Site Reliability Consultant
Location: Costa Rica | Remote | Work from Home
Employment Type: Full Time
Position Overview
Pythian is building a next-generation Site Reliability Engineering team and is seeking motivated and talented individuals to join. As a Site Reliability Consultant, you will act as a technology leader and advisor for clients, as well as a mentor for other team members. Projects will focus on infrastructure architecture, automation, and intelligent monitoring systems, from design through implementation. If you are passionate about data and eager to advance your career, this role is for you.
Responsibilities
- Operate, maintain, and administer solutions to enhance customer infrastructure's operational efficiency, availability, and visibility.
- Plan maintenance activities, create design documentation, and develop standard procedures.
- Provide Root Cause Analysis reports for outages/incidents (ITIL - Problem Management).
- Observe and provide feedback on the current state of client infrastructure, identifying opportunities for improvement in resiliency, incident reduction, and automation of repetitive tasks.
- Contribute to, improve, and maintain team documentation regarding client systems, infrastructure, procedures, policies, and schedules.
- Gather and document information about client environments through audit activities, analyzing it to identify improvement opportunities and best practices.
- Collaborate with teammates to foster continuous improvement in the team's working culture.
- Act as a technology leader for clients and drive discussions on technology roadmaps.
- Participate in an on-call rotation in an escalation capacity.
Requirements
- Experience with Google and AWS Clouds, including infrastructure as code deployment (Cloud Formation, Terraform, Opsworks, etc.).
- Proficiency in scripting and automation of administrative tasks using Python and Scala.

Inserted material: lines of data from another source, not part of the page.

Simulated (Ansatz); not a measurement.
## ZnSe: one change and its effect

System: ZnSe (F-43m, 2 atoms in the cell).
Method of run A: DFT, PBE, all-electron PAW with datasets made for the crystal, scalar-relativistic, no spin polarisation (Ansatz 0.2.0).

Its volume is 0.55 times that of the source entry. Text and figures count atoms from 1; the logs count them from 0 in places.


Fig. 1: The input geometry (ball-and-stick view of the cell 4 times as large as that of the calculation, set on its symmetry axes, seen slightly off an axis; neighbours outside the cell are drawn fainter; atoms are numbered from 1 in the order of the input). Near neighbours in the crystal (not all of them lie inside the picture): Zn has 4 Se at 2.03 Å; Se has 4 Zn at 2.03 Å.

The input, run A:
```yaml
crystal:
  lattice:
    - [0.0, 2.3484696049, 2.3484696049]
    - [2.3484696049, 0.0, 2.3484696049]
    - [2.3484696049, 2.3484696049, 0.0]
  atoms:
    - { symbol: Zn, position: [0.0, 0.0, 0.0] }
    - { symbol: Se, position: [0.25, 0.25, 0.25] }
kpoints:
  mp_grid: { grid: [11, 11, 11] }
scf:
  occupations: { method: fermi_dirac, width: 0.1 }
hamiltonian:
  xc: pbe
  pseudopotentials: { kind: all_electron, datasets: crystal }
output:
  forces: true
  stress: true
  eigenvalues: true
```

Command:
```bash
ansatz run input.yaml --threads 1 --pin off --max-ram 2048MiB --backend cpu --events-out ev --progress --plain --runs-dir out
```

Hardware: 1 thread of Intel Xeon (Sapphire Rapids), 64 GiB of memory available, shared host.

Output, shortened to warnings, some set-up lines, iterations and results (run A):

- Solid understanding of microservices architecture and container technologies (Kubernetes is a must, Docker, lxc, etc.).
- Clear understanding of software development lifecycles and best practices from an infrastructure perspective (PRs, merge, rebase, etc.).
- Understanding of end-to-end operations of a ‘Business System’ versus its components.
- Comprehensive systems hardware and network troubleshooting experience.
- Experience with common Linux distribution platform installation, configuration, performance tuning, and cloud migration.
- Knowledge of TCP/IP networking, NIC bonding, and network services configuration (DNS, NTP, DHCP, SMTP, etc.).
- Experience with the operation and administration of virtual infrastructure, including at least one hypervisor (VMware, Hyper-V, KVM, etc.).
- Ability to describe IaaS, PaaS, SaaS, their pros and cons, and use cases for virtualization and cloud.
- Experience with administration of web servers and supporting technologies, including network load balancers.
- Experience in the design, development, and deployment of Puppet.
- Experience with system and application error investigation, troubleshooting of access/availability issues, including deep multi-system root cause analysis.
- Experience managing networking devices, such as switches and firewalls from various vendors.
- Solid understanding of DevOps tools, processes, and culture.
- Ability to quickly learn new technologies.
- Ability to provide accurate work scheduling and task estimations for work delivery.
What You Get in Return
- Love your career: Competitive total rewards package. Opportunities to blog during work hours and take time off to volunteer for your favorite charity.
- Love your work/life balance: Flexible remote work from home with no daily travel requirements to an office. All you need is a stable internet connection.